Non-minimal couplings to $U(1)$-gauge fields and asymptotic symmetries

TL;DR

This paper investigates the asymptotic symmetries of electromagnetism with non-minimal scalar couplings, showing that these couplings do not alter the asymptotic symmetry structure compared to the free theory, and analyzing the effects of duality and gauge transformations.

Contribution

It demonstrates that non-minimal scalar couplings in electromagnetism do not change the asymptotic symmetry group, extending understanding of gauge symmetries in extended supergravity models.

Findings

Asymptotic symmetries remain the same as the free theory with non-minimal couplings.

Duality symmetry is broken to a compact subgroup by asymptotic conditions.

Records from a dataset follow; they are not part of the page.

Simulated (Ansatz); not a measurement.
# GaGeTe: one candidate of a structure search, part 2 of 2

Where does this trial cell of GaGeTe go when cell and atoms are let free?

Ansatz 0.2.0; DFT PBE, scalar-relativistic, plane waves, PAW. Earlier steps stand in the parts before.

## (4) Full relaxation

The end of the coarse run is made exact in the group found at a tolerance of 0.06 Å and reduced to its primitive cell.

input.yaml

Logarithmic gauge transformations help simplify the symmetry algebra.

Abstract

We analyse the asymptotic symmetries of electromagnetism non-minimally coupled to scalar fields, with non-minimal couplings of the Fermi type that occur in extended supergravity models. Our study is carried out at spatial infinity where minimal and non-minimal couplings exhibit very different asymptotic properties: while the former generically cannot be neglected at infinity, the latter can. Electromagnetic non-minimal couplings are in that respect similar to gravitational minimal couplings, which are also asymptotically subdominant. Because the non-minimally interacting model is asymptotic to the free one, its asymptotic symmetries are the same as the ones of the free theory, i.e., described by angle-dependent $u(1)$ gauge transformations. We also analyse the duality symmetry and show that it is broken to its compact subgroup by the asymptotic conditions. Finally, we consider logarithmic gauge transformations and use them to simplify the symmetry algebra.